1 Introduction
CRoss Industry Standard Process for Data Mining (CRISP-DM) is a methodology that is grouped into activities that are described in four levels of abstraction, ranging from general to specific: phases, generic tasks, specific tasks, and processes instantiated in life cycle of data mining projects.
CRISP-DM contains phases, tasks, and relationships between tasks, where phases are neither rigid nor consecutive, but are flexible, discontinuous, and repetitive throughout the project’s life cycle. Similarly, CRISP-DM defines tasks, products of these tasks, terminologies, and it characterizes types of data mining problems.

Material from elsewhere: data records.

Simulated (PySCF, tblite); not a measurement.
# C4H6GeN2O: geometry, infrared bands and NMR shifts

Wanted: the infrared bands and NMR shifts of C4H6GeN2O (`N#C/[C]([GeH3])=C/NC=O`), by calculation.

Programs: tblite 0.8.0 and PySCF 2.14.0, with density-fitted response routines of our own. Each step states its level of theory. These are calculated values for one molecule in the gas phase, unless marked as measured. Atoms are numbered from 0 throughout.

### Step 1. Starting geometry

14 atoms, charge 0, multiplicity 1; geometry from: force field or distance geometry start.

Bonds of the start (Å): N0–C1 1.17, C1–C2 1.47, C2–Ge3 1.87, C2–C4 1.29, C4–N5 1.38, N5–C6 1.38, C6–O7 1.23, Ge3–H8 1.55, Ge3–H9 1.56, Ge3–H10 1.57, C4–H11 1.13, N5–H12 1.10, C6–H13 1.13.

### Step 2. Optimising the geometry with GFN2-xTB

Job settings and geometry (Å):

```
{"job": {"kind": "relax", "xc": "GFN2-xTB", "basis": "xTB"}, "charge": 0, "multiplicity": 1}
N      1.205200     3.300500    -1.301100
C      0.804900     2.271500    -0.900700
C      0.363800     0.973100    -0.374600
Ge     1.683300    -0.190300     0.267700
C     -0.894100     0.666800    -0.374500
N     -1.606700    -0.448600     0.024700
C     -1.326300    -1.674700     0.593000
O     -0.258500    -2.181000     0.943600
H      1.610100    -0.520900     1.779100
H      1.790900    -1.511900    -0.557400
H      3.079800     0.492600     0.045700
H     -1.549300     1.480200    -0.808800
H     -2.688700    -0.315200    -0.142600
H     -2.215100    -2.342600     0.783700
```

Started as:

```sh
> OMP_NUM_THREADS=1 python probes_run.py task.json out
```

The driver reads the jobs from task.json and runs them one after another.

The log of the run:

CRISP-DM has six phases: business understanding, data understanding, data preparation, modeling, evaluation, and development. These phases contain a set of actions that help users to make decisions in data mining projects [–3].
Essence is a theory that finding a kernel widely used and accepted elements, and redefine a solid theoretical base supported by proven principles and best practices of different methods of software development.
Therefore, Essence is considered to generalize software engineering because it identifies universal and common actions and elements of the software life cycle.
These elements help describe different methods of software development for using simple and universal language. Furthermore, Essence allows evaluating, comparing, and measuring the efforts and essential, common, and universal elements of the best practices identified in the software life cycle [–6].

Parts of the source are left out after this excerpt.